What were the biggest surprises or challenges you encountered on your career path and how did you deal with them?

I was most surprised at how much freedom I had in an industrial setting. When people compare academia and industry roles, academic freedom is often touted as a key selling point for academia. I’ve had the exact opposite experience in my roles. I felt more restricted in my day-to-day work in an academic lab than I have in industry. Now, that is incredibly lab dependent, but I’ve had so many opportunities to pursue my curiosities in Henkel compared to other roles I’ve had previously.

A good case in point is that only a few months after starting in ASG, I went to my manager, Hugh Fay, as I wanted Henkel to invest in upgrading one of our machines. He supported my request and we managed to invest in newer equipment for me to run and that has made a major impact on my workflows. This has enabled me to do more in-depth analysis of our materials and even build libraries of reference spectra for us to use.

Do you have any productivity tips that help you through the day?

I always get a productivity boost from completing tasks, so getting a few quick and easy ones done is a great way to motivate myself to tackle the long and difficult tasks. Another is to be realistic in your timelines. Time and time again, I’ve seen newer analysts look at a job that takes me a day to do and think it will be the same for themselves. This is rarely the case! Problem-solving is making a few large decisions on the direction to take and hundreds of smaller course corrections that help you get to the root cause of an issue. It’s the understanding of all the smaller influences on a process that comes with experience that make you a more efficient problem-solver, but when you start out you won’t have any idea what those are!

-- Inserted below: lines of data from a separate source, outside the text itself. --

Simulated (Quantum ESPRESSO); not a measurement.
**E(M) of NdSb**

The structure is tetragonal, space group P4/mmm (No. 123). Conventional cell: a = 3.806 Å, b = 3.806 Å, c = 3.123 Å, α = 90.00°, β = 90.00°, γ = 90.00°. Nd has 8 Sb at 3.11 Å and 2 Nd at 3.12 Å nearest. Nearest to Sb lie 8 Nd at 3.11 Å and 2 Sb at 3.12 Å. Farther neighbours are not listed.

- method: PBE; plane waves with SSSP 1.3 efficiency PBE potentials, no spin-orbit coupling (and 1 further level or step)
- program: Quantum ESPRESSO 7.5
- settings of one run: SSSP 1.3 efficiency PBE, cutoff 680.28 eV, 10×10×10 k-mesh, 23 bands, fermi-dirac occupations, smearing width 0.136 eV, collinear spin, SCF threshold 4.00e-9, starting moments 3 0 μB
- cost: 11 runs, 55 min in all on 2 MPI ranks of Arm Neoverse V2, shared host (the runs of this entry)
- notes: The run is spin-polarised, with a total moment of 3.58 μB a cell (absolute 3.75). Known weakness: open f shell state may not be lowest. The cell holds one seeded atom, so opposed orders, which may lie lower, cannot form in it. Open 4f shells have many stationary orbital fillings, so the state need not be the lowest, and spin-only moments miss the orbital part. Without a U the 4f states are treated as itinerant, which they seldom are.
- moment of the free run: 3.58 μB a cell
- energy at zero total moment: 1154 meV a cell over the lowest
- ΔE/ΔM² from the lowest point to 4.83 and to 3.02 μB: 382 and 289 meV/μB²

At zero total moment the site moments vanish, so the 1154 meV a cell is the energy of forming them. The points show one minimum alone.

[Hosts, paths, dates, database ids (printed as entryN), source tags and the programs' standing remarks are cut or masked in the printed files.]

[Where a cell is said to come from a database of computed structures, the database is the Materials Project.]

What do you enjoy most about your job?

As cliché as it is, the people. Good colleagues make the world of difference when it comes to pulling yourself out of bed in the morning. The team I work with is full of experts in their specific analytical techniques, so it’s great to have that knowledge on tap and allows a lot of cross-pollination of ideas. We’re always looking to do the best for our customers, so we tend to use the right tool for the jobs without much ego getting in the way. If I can’t resolve an issue using my technique, my colleagues are always willing and able to support me with their techniques to help us resolve issues.

How has this role changed as this sector has grown and evolved?

The biggest shift has been the increased amount of regulation involved. We are increasingly being asked to support regulatory filings for things like REACH (Regulation on the registration, evaluation, authorisation, and restriction of chemicals). For the first time, our customer has been regulatory bodies which usually means more paperwork and oftentimes vague requirements on their part. These have been fun challenges, but they can drag on if it’s all you’re doing. Thankfully I have plenty of other interesting problems to solve in between REACH requests.

What advice would you give to those considering a career in this area, or just starting out in one?

The best colleagues are those who love what they do. When you are interested in what you do, it naturally attracts people to interact with you and gives you an opportunity to teach others about the skills you have and what you can offer them. I am incredibly lucky that one of the first analytical techniques I picked up, mass spectrometry, became a passion of mine.

I’ve had countless opportunities to share this interest and use it solve real-world problems for others. Getting here was equal parts luck and a willingness to leave behind things that did not ‘spark joy’ as Marie Kondo would say. Be willing to try many pursuits when you’re young so that you can work on something you really enjoy for the rest of your career.